Proposed Balanced Budget Amendment Is a Fraud

Posted July 18, 2011 at 5:55pm

It’s hard to believe that the House is planning to debate yet another proposed balanced budget amendment to the Constitution, an idea that was so discredited so long ago that it is typically discussed by constitutional scholars, economists and budget experts in tones and words that at best indicate ridicule, scorn and contempt.

I have two mock horror movie posters in my office from previous balanced budget debates that, with great artwork and a real flair for sarcasm, show the proposed amendments from those times are anything but serious policymaking. Both posters include quotes from across the political spectrum that show a total lack of respect for what was being considered.

One quote, from David Brinkley, asked, “Has there ever been a bigger hoax in Washington?” Another, by Judge Robert Bork, said the amendment was “ineffective or damaging, and perhaps both.” A third, from conservative icon (at least at the time) James J. Kilpatrick, called the amendment “preposterous.”
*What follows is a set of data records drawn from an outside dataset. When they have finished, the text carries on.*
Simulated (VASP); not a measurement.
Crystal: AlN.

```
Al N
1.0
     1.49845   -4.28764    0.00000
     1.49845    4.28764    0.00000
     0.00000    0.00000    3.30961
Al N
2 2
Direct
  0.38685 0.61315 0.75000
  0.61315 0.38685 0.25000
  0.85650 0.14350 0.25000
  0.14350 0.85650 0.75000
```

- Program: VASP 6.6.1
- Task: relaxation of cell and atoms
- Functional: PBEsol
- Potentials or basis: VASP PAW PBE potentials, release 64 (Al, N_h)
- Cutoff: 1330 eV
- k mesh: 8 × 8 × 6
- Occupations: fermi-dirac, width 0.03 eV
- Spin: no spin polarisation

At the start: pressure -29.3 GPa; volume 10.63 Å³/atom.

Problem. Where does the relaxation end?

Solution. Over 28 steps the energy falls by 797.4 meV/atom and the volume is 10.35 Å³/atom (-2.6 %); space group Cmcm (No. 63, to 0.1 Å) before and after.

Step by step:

These posters were from debates that took place 20 or so years ago. What makes consideration of another balanced budget amendment even worse than the ones from previous years is that, from any reasonable point of view, the proposed amendment itself is much worse than all those that have come before it.

Start with the most basic element of all: H.J. Res. 1, the proposed balanced budget amendment to the Constitution approved by the House Judiciary Committee on June 23, doesn’t actually require that the federal budget be balanced. Instead, it’s a spending and tax limitation that could — and in my estimation likely would — lead to the federal budget not ever being balanced. The name of the proposed amendment so incorrectly describes what it would do that it must be considered to be intentionally misleading.

Then move on to what has always been one of the biggest sticking points with every balanced budget amendment — the difficulty in delivering what’s promised.

H.J. Res. 1 would limit spending to 18 percent of something called “economic output,” a term that it doesn’t define and has no agreed-upon meaning in the economic, budget or legal worlds. Equally as important, even if there was a common assumption about what economic output really means or enough legislative history for the courts to conclude that gross domestic product is what Congress really meant (and so far there is neither), there is nothing to stop changes being made in how the GDP is determined so that complying with the amendment’s provisions is easier.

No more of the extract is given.